Tuesday 26 July 2022

Hula Leftovers Marcel Top


Honestly, I don't know exactly when I made this top, but I know it's taken me at least 18 months to get some photos of it. I haven't worn it much either, probably because it doesn't usually feel very tropical here in the UK, plus we haven't been abroad for three years. However, in advance of our trip to Italy next week during which I predict I'll wear this a lot, I thought I'd share this project. 

I also want to highlight a sewing pattern that is a great potential scrap buster. I had some weird-shaped leftovers of Hula viscose crepe from my Helios dress. The tank top view of Chalk and Notch's Marcel pattern was a great basis for making a casual, hot-weather top from those leftovers. It's formed from panels, although this busy fabric print obscures the seam lines so it's hard to tell. The volume is created by gathers into the front and back yoke, and this, combined with the flow-y nature of the fabric, will hopefully make it a breezy top to weather in the hot, Italian summer. 
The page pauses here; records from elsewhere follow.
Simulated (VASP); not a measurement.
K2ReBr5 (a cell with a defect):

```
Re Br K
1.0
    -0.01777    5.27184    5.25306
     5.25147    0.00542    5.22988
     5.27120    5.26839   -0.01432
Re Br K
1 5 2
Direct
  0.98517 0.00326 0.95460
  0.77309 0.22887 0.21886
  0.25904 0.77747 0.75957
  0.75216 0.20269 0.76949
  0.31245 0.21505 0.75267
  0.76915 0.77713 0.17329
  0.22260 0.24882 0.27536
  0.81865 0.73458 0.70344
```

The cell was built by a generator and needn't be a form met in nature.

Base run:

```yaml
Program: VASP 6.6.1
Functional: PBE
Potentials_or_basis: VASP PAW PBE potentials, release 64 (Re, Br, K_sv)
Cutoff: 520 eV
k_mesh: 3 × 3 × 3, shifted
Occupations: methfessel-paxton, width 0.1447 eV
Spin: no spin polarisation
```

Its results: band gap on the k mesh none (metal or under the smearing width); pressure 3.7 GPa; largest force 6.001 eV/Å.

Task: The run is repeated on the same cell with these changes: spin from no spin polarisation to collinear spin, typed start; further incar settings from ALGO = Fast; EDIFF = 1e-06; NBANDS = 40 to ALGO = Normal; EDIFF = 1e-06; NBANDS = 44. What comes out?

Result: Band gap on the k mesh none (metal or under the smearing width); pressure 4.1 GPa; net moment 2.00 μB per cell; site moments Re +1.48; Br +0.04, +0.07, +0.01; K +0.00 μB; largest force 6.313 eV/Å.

I love how making your own clothes means you can customise details you might otherwise not think to alter on a RTW garment. I have one shoulder lower than the other. This means that one of the straps of shop-bought clothing (and a few handmade ones also before I realised this about myself!) would repeatedly, and annoyingly, slide off my shoulder. To correct this, I made one of the straps considerably shorter than the other. I also took care to fix the strap to the back yoke to follow my bra strap position to provide almost-complete bra coverage. 

This project might also look cool using different scraps of viscose for each of the pieces and panels. 

Friday 1 July 2022

Free Pattern Friday: Full Moon Bag

Welcome to my monthly 'Free Pattern Friday' feature, where I road test a free sewing pattern or tutorial: sometimes a children's one, sometimes an adult's one . I publish these posts every first Friday of the month, timed to provide inspiration for those who plan to get their sew on over the weekend. I firmly believe that, if you pick your projects carefully, sewing doesn't have to be a crazy-expensive way to clothe yourself and your family. I also firmly believe that pattern designers deserve to be properly paid for their work, so if you enjoy using a pattern and can afford to do so, make sure you support that designer. Some designers' websites offer the option to make a donation, alternatively you can buy one of their paid-for products. If you can't afford to do so, you can support the designer by sharing your project via social media to help draw more attention to their work. Thanks to all the amazing pattern designers who have offered up their hard work for us to enjoy for free.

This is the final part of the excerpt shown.